Thursday 26 March 2015

Getting variable labels in R, from SPSS

When using R, we may need find our data has been saved in a different statistics package. While there are some export functions in other statistical software that will export to a different filetype, or we may simply use a .csv file, R can import some datasets from their native filetype.

SPSS is one of those filetypes. SPSS datafiles have a .sav extension, and we can import these into R using the foreign package. This package is installed by default as part of the R core installation.

Ensure the foreign library is attached:
library(foreign)

There is a nifty trick to getting the filepath for the SPSS datafile you wish to import, use:
file.choose()

Copy and paste the filepath into this code:
dataset = read.spss("[filepath including filename goes here]", to.data.frame=TRUE)
The option at the end creates the R file as a dataframe, which is the type of data object I want in R.

Note: I am using dataset as my dataset name in this example. Use whatever name is best for you, and remember to change all instances of dataset to your actual dataset name in later code.

Unfortunately, if your SPSS datafile had variable labels (e.g. "Sex of respondent"), these aren't shown in the R dataframe, only the variable names are shown (e.g. Sex). While the name is often clear for variables such as sex, you may find that the names are less clear for other options (e.g. for a survey containing multiple "select all that apply" type questions/responses). It is therefore very useful to have the list of variable names and their associated labels.

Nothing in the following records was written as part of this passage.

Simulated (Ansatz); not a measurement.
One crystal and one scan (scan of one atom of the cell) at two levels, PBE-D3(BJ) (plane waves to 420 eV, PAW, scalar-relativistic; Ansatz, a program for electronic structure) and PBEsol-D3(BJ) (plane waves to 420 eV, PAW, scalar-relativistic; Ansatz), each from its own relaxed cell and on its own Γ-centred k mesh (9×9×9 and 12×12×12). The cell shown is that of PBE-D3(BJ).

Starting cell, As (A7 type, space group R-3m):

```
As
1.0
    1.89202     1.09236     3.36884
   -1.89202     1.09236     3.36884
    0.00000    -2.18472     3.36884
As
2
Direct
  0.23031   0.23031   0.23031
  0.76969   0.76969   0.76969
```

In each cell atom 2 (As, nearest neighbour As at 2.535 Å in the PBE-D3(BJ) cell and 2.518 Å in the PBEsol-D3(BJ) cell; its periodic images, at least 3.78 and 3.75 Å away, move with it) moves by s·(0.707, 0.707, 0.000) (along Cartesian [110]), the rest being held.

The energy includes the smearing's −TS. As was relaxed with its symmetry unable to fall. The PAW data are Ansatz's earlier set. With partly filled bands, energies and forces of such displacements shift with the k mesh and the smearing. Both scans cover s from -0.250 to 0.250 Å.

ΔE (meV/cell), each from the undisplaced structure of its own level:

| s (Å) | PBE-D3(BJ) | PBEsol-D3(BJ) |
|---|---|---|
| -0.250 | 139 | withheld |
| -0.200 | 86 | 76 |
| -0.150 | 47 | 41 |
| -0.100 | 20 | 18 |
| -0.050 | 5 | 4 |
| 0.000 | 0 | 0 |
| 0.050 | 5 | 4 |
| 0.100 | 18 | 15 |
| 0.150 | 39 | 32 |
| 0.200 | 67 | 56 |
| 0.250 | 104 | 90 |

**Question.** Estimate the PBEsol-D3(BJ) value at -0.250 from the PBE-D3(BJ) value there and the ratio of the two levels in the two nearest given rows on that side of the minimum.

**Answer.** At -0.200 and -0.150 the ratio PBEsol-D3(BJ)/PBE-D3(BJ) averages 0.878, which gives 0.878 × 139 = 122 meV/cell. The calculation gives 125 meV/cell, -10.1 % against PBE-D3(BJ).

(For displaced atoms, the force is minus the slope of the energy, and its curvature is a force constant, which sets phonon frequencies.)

You can simply print the concordance to the console by using:
attr(dataset, "variable.labels")

I didn't find this helpful, for two reasons:
  • I have a lot of variables, so it takes up a sizeable amount of console space
  • I am going to keep referring to the labels when I need to do analyses, and retaining the information in the console is not helpful if I have to keep scrolling back, or reissuing the command
I found it much more efficient to output the variable names and their labels to a separate dataframe that I can use:
dataset.labels <- as.data.frame(attr(dataset, "variable.labels"))

Voila, 5 lines of code to get my SPSS data and variable labels into R.